March 11, 1999
Please Note: This Opinion has been modified by Opinion 12-143, which advises that an individual subject to the Rules Governing Judicial Conduct may attend criminal proceedings involving his/her 4th degree relative by blood or marriage in any county where such proceedings are pending.
Digest: A judge may accompany his/her child to a small claims proceeding in which the child is a party, and may observe such proceeding as a member of the audience only if the proceeding is being held in another county and the judge is likely to remain an unknown observer.
Rule: 22 NYCRR 100.2(C); Opinion 90-26 (Vol. V).
A judge asks whether it is permissible to accompany his/her child to a small claims proceeding in which the child is a party and either sit in the audience and observe the proceeding or next to the child during the proceeding.
The Rules Governing Judicial Conduct prohibit a judge from lending the prestige of judicial office to advance the private interests of others or conveying or permitting others to convey the impression that they are in a special position to influence the judge. 22 NYCRR 100.2(C).
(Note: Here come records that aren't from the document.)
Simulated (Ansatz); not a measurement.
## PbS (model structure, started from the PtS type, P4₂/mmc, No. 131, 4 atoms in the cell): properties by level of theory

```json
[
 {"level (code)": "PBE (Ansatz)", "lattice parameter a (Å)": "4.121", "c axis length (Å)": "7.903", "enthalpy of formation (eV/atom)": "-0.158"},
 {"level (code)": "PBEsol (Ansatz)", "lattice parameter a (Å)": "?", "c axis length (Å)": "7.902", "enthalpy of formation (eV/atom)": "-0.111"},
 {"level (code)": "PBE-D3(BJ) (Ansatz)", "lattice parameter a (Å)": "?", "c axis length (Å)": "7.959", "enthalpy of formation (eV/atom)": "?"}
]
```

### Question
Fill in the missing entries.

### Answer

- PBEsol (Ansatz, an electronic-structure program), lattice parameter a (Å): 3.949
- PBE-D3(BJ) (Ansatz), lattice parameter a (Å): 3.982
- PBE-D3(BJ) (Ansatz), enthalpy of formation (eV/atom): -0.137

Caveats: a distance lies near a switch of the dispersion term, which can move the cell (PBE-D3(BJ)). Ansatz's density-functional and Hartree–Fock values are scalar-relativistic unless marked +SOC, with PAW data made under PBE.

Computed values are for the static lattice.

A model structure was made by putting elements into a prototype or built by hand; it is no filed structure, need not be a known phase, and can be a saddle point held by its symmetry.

In Opinion 90-26 (Vol. V), this Committee advised that a judge who had children who were practicing attorneys was permitted to sit inconspicuously in the observer's area of a courtroom in order to view the children's performances. But, the Committee went on to say, the judge should not do this in any court located within the judge's own county nor should the judge observe in any court in any other county where it is likely that the judge may be recognized. Opinion 90-26 (Vol. V).
The Committee believes that the same considerations apply at least with equal force where the child is a party. Consequently, it is our opinion that the judge may accompany the child to a small claims proceeding, sit in the audience and observe the proceeding as a member of the audience, but only if the proceeding is in a county other than where the judge sits and where it is not likely that the judge is known.